The Northern District started making copies of requested court transcripts (not depositions) available online via Pacer – click here for the Northern District’s statement on its new transcript procedures. This is great news for Northern District litigators and litigants. It will be much easier to get information about ongoing cases and, in time, prior cases, information that used to require calls to court reporters or prior counsel.

But the online transcripts also create additional responsibilities.* Pursuant to recently added Fed. R. Civ. P. 5.2 (click here for the Blog’s discussion for 5.2), certain personal information – social security numbers, identities of minors, and financial account numbers, for example, must be redacted from filed papers. Counsel for a party has twenty one days after a transcript is filed to e-file a Transcript Redaction Request that specifically identifies the information to be redacted and its exact location within the transcript. Also, the request cannot fully list the information to be removed, because that would require redaction of the Redaction Request.

If redaction of information beyond personal identifiers is desired, a separate motion to redact must be filed with the court. When a transcript is redacted, only the redacted version will be made publicly available.

A couple of other notes regarding availability and pricing:

  • Transcripts will be e-filed by the court reporter within three days of delivery to the party requesting the transcript.

  • For ninety days after filing, a transcript will be viewable only electronically and only at the Clerk’s office. After ninety days, the transcript will be publicly available anywhere online.

  • Pacer’s fees will not be capped at thirty pages for transcripts.

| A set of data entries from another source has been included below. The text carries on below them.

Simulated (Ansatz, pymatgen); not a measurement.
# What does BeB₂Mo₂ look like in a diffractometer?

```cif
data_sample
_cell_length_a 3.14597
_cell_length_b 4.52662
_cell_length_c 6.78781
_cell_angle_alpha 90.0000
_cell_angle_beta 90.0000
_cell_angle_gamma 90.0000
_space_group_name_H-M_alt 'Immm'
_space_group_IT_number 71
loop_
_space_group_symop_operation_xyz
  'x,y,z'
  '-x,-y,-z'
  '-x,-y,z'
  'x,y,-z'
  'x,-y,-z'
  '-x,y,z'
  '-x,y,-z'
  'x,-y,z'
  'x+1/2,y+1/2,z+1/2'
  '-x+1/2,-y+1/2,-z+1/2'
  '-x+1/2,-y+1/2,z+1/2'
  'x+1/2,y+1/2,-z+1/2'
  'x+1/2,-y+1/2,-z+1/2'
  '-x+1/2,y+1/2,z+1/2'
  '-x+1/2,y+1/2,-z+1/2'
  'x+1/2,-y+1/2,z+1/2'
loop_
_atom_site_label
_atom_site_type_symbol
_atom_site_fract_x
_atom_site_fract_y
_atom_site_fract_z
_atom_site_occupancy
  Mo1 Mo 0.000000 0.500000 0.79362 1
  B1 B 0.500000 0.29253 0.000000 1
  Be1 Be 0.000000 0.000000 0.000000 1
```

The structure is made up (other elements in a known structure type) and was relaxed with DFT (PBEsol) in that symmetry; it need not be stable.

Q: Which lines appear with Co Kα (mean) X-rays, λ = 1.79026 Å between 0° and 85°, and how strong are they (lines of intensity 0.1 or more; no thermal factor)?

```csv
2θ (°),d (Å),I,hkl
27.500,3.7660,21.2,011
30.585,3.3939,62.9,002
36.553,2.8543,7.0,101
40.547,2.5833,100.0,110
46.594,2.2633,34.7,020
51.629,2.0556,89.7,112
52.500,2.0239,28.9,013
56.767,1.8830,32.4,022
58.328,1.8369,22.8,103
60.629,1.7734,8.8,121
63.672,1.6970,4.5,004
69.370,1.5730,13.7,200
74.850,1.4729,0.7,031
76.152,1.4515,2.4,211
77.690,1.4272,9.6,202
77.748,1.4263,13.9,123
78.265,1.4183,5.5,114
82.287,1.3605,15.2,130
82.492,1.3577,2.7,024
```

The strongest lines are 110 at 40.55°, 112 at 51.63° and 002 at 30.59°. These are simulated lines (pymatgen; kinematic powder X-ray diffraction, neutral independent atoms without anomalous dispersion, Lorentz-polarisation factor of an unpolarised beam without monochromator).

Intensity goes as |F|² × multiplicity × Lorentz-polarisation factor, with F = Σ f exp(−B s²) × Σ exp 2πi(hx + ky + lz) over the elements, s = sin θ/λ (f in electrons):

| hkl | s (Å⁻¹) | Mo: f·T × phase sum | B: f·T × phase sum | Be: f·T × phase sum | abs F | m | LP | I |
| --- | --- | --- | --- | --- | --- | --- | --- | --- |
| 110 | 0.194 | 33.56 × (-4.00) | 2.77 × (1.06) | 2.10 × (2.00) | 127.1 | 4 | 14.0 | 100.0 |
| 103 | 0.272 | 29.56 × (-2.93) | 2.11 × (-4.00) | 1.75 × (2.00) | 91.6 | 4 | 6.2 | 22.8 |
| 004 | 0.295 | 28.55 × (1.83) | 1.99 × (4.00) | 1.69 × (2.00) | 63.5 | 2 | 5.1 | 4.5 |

*  This may seem like excessive discussion of procedural minutia, but if you litigate or practice in the Northern District, or anywhere that puts transcripts on Pacer, I encourage you to read on. Online transcripts increase the risk of violating the Federal Rules of Civil Procedure (see discussion regarding Fed. R. Civ. P. 5.2 below) and of accidental public disclosure of sensitive or confidential information regarding litigants or witnesses.